An interview for the Polish climbing magazine GÓRY #185 (October 2009).

When you are bouldering do you try to use holds or you don`t care about and jump as much as possible?

When I go out bouldering I usually try to climb the line in its original way, not skipping holds. If I can`t do it or if it looks funnier to me doing the climb dynamically then I`ll go with that! Many of my first ascents of boulder problems are very difficult for short climbers because they have huge reaches in them between holds. 


How much you can give your record in V-grade or Font?

Wow, I’ve been asked this question so many times and it is so hard to explain how I feel about it. The dyno is very hard to rate because of its nature. In one way yes, dynoing is an extension of rock climbing (on an artificial climbing wall with climbing holds) but in another way its movement is so different and 99% of the difficulty does not have to do with specific climbing techniques (finger strength, foot work). If I had to grade it I would say V13-14. Nothing higher because I truly believe that this sport hasn`t seen its biggest jumps yet. Each day I train I can feel myself getting stronger and will only keep on training to jump further! This sport is so hard to train for because I`m really the first ever to actually specifically train for the dyno!

I suppose that your style of climbing is quite dynamic. You opened Zion with amazing jump... But can you say on which route dyno was the trickiest for you?

Zion was very special to me in that I had to learn a lot about myself along the way. I think the hardest part was that everybody I took out there said it was impossible and falling every try for days on end really starts to take its toll on you mentally. I just had to keep coming back and never give up! I started hitting about 1.5 feet below the end holds at the beginning of trying it and made tiny amounts of progression each day until I stuck it!
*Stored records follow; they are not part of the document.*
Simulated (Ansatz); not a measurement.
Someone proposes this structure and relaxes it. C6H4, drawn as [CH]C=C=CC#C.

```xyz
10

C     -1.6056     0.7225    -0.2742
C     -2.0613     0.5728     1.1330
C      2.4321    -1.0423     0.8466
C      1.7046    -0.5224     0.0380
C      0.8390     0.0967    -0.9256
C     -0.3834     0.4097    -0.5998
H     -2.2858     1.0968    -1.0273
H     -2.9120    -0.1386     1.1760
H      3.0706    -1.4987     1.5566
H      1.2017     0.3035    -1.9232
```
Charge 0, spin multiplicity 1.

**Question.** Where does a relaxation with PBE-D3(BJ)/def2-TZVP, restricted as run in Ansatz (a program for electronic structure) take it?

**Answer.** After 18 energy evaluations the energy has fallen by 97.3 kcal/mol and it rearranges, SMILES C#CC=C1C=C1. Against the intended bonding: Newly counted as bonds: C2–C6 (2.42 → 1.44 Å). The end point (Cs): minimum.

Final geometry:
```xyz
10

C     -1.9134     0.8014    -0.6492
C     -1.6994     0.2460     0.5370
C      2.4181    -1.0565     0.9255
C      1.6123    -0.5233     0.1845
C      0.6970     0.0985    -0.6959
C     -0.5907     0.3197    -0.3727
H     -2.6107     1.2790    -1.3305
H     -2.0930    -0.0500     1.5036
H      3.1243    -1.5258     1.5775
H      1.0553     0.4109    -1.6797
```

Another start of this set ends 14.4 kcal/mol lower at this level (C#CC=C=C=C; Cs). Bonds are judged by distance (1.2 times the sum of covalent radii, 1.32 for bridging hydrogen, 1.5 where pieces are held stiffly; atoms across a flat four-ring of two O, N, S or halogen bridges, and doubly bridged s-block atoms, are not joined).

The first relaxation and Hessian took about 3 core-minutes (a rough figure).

In the last issue, in the interview with Kilian Fischhuber we had some discussion about words by Ty Landman, who said about the end of human possibilities in the bouldering grade, that holds can`t be too smaller etc. Adding new difficult moves is rather going to sport route climbing and "kills" bouldering, which is looking for the hardest possible move (not 60-70 moves problem, but still on the small form of rock). So, do you think that dyno can be future and chance for breaking grade, which in the last time can`t be more than 8C?

Maybe, but there are so many different types of dynoing. Example, my style, which is the biggest move jug to jug. There are dynos like hale bop, which is a semi-bad crip rail to a lip. Then there are dynos from bad holds to bad holds.

Are you working on some hard problem?

Yes I have a monster project up in the mountains at about 12,000 feet! It`s 2 juggy crimps to a football shaped end hold on the lip. About 8ft 8inches is my guess. It`s straight up hold to hold and overhanging at least 20 degrees. Super hard! It`s a whole different game when the hold is straight up and not out at a 45 degree angle because you can`t use momentum of the swing to help carry you up the wall.

In Sheffield some sponsor gave 1000 pounds for climber who will beat your record. Do you have some advices for challengers?

I didn`t even know about that! Train hard, don’t give up, and mentally prepare!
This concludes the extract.